Editorials

Do You Cloud, Part II…?

I had a few emails, and a comment on the site that indicate that people are still not entirely on board with cloud-based services. Security, security, security. Security is the issue that most people bring up as the reason for being cautious. It could be access to their information, it could be becoming a target for hacking, or it could be controls over their environment.

Is there any difference in your decision making when you consider a Virtual Machine environment (infrastructure as a service) vs. database services (and others)? When we first made the move, we considered the VM approach to be the most controlled, but it was all because of our own history and our own comfort-level with the technology.

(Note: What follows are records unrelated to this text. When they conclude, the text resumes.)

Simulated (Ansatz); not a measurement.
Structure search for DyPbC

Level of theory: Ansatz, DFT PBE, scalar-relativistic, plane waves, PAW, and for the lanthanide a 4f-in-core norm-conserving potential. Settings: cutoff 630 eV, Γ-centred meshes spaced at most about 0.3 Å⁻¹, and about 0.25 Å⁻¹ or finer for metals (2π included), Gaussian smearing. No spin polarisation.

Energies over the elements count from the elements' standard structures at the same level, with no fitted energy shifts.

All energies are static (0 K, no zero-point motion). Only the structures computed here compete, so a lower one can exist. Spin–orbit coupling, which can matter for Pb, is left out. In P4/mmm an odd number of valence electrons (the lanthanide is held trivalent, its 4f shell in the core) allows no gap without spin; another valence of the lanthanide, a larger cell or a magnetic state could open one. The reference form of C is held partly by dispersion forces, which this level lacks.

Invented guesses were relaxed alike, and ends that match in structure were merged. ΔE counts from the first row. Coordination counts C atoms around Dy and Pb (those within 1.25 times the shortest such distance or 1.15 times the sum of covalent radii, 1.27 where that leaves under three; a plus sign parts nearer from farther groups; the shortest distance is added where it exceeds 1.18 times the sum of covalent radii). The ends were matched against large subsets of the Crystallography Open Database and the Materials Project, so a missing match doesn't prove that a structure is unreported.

It was based in control. Since we’re responsible for the instances, we can lock it down as only we know how to… right?

Is the type of implementation in the cloud important to your consideration? Have you worked through options to determine the differences?

I ask because I suspect the commenter on the site (thanks Dennis) wouldn’t care WHAT manner of implementation is done in the cloud, it’s just not ready for their systems yet.

From what I’ve seen, if you take a step back and implement best practices from the vendor and work through really understanding what’s happening and where the remaining issues may be, it can be incredibly secure and controlled. But the process, especially with that first implementation, can be surprisingly complex. There can be many moving parts to work with and consider, and best practices around each.

For example, if you’re setting up a system on AWS, data on S3 can be encrypted at rest, but you need to think about all of the moving parts – from where and how you host the site, to data collection, to data transmission to the database… The same issues we’ve talked about (data in transit, data at rest, data access) – and the answers will likely be different in the cloud.

I suspect this may be an area that bites some of us. Understanding that each of these needs to be re-considered and thought through. How is it done, what’s the best way, what are the downsides of the choice…

We made choices based on our own on-premises environment first. That was a huge mistake, we made assumptions that what we had been doing on-premise and co-located would be best as a VM, best in a SaaS environment. We ended up with gaping issues for access (some too much control, some needed to be tightened).

I say all of this because I’m curious if the type of cloud environment impacts your choices and opinions about moving an application to the cloud… does it help or hurt? Virtual machines, PaaS, SaaS, etc. What’s your weapon of choice?